‘Spaceballs 2' is coming! Wait, what was so cool about the original ‘Spaceballs'?
Hey, what's a few decades between friends, amirite?
Given that three-quarters of the current moviegoing audience was not even born 38 years ago, a person might wonder why they should care about a 'Spaceballs' sequel. Well! We. Have. Answers.
The sequel will have a director and that director is not Brooks, perhaps because Brooks is 98 years old. Plus the jokester hasn't directed a movie since 1995's 'Dracula: Dead and Loving It.' But Brooks was, indeed, the auteur behind 'The Producers,' 'Blazing Saddles' and 'Young Frankenstein,' so he might make it in Hollywood someday. Tell the folks at CAA: 'Spaceballs 2' could be the boost his resume needs.
The news so far, according to Variety, is this: Brooks will be back as Yogurt — just plain Yogurt — and Josh Gad will star. Perhaps he'll star as Outerspace Olaf, a mercenary snowman who likes warm hugs and thinks a space princess is a person worth melting for. Gad, Benji Samit and Dan Hernandez are writing the script, and Josh Greenbaum ('Barb and Starr Go to Vista Del Mar') will direct.
Please don't argue. It's a known fact that Everybody loves Bill Pullman.
The 'Spaceballs 2' team loves Bill Pullman so much that, according to Variety, in addition to inviting him to reprise his character from the original comedy, they have also cast his son Lewis Pullman in a role to be named later. Let's hope the elder Pullman's Lone Starr has eased into retirement and Pullman the Younger gets to play a younger version of the Luke Skywalker-scented hero.
Exactly! There's still room to improve!
''Spaceballs' might have been much funnier and more inventive on a much smaller budget,' The Times said in its 1987 review of the movie. 'Occasionally the expense pays off, as in the wonderful opening shot of an insanely elaborate starship that sweeps over us against inky infinity, going on and on ... and on and on! But sometimes the elaborate jokes just clang and clunk, as when Lone Starr jams the Spaceballs radar with real jam — and no peanut butter.'
That sounds like an argument for half the budget, double the jokes and a variety of Uncrustables at the craft services table.
The year 2027 is so close, yet sounds so far, far away. It also will mark the 40th anniversary of the release of the original 'Star Wars' movie, which was once known simply as 'Star Wars,' not 'Star Wars: Episode 4 — A New Hope.'
As the glorious celebrations of Luke, Leia, Han, Chewie, Yoda, Obi-Wan and the gang ring out in Hollywood in 2027, 'Spaceballs 2' should land next to them with a resounding fart. A resounding fart joke, at least. Maybe two.

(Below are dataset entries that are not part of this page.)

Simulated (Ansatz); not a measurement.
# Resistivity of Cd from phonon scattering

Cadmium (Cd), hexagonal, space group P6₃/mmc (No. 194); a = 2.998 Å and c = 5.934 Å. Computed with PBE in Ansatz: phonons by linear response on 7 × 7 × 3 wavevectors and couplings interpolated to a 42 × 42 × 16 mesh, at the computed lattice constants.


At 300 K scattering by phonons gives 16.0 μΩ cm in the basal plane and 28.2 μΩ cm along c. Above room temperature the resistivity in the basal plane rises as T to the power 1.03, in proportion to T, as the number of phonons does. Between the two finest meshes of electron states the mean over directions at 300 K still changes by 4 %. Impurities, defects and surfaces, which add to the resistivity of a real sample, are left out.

Sure, Rick Moranis will be back for 'Spaceballs 2,' per Deadline, reprising the role of Dark Helmet, the villain whose voice resonates and booms when his helmet is down and turns squeaky and annoying when the mask is raised. And Keke Palmer, who was born in 1993, will reportedly have a part as well, though no clues have been given as to who or what she'll play.
Just don't have Palmer play Jar Jar Binks' father's brother's nephew's cousin's former roommate, please, because Dark Helmet already spent that punch line on Lone Starr back in 1987. Jar Jar was, of course, the duck-billed breakout star, sorta, of 1999's 'Star Wars: Episode I — The Phantom Menace.' Don't click that link, just take our word for it.
That said, you know there just has to be a Jar Jar Binks gag or two in 'Spaceballs 2.' Read aloud with me now: Mesa no tink so, you say? Ex-squeeze me, but yousa be wrong. Terrible tings goen happen if Jar Jar remains nothing more than the most annoying and unnecessary CGI character ever to please George Lucas. Give the Gungan some gas to go with that pidgin English and anything could happen.
In our post-#MeToo landscape, rife with 'you can't say that' sensibilities, some 'Spaceballs'-style gags might fall flat. Then again, as The Times said in its 1987 review of the original film, 'This is a multimillion-dollar extravaganza satirizing other multimillion-dollar extravaganzas — which begins to seem a bit like attacking a President by hitting him over the head with another President.'
Given that in the occasionally dystopian 2020s, hitting presidents over the head with other presidents is no big deal, the new film might make perfect sense, even if it doesn't improve one bit. Then again, will Yiddish gags play to the keffiyeh-clad youngs? Or will the jokes simply bomb?
Only 'Spaceballs 2' will tell.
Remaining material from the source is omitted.